Category Archives: overlap problem

Balisage Impressions, At Long Last

I tend to write these “long time no post” posts from time to time. It’s a guilt thing, I suppose, and it’s how this post began life.

This time, though, I did have things to write about. There is the Balisage 2012 markup conference I attended two weeks ago, and it would be such a waste not to post something on it. I gave a paper there, my little something on how to implement XProc with more XML, and I even participated in MarkLogic’s demo jam with even more of the same. Great fun, that.

The most fun I had at Balisage had to do with listening to others give papers, however, with special mention having to go to Wendell Piez‘s talk about how to process LMNL (non-XML) markup. LMNL is all about overlapping structures, the kind of thing that XML just won’t do, and it’s absolutely awesome. For some reason I’ve not given the overlap problem (or, for that matter, the related problem with discontinuous structures) much thought lately. I should have. LMNL, it seems to me, should be very useful for analysing dead languages such as Middle Egyptian where overlapping markup could be used to present alternative interpretations for grammar, pronunciation, and so on. There’s a paper begging to be written, right there. Next year, maybe.

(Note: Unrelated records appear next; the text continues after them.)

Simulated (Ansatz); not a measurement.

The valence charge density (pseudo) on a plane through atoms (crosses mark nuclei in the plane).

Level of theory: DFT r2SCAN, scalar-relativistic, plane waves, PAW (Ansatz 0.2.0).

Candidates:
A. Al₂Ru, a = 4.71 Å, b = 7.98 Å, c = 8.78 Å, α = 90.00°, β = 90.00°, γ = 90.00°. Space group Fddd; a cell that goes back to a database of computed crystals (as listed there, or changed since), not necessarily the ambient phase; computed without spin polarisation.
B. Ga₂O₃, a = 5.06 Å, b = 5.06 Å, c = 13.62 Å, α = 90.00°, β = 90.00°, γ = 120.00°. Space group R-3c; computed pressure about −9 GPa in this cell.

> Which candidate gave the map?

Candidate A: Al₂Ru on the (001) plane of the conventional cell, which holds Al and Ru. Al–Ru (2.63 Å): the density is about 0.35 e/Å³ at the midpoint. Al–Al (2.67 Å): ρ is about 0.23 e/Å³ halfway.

It is good sometimes to remember that XML is not the answer to everything.

But there was more, a lot more. There were some excellent presenters, such as Steven Pemberton discussing abstraction errors (among others, in the C language), Norm Walsh with his compact XProc syntax proposal, and, of course, the undisputed king of keynotes, Michael Sperberg-McQueen, who, as Eric van der Vlist tweeted, “has a special gift to make each presenter feel clever in his closing keynotes.” And so many others.

And I really should mention Betty Harvey’s talk about implementing low-cost electronic documentation for a DoD contractor. In glorious SGML. I love history lessons, especially in my chosen field, and Betty’s was a stroll down memory lane.

Anyway, Balisage was fun and you really should have been there. Or maybe not if you aren’t into markup, but if so, why are you still reading this?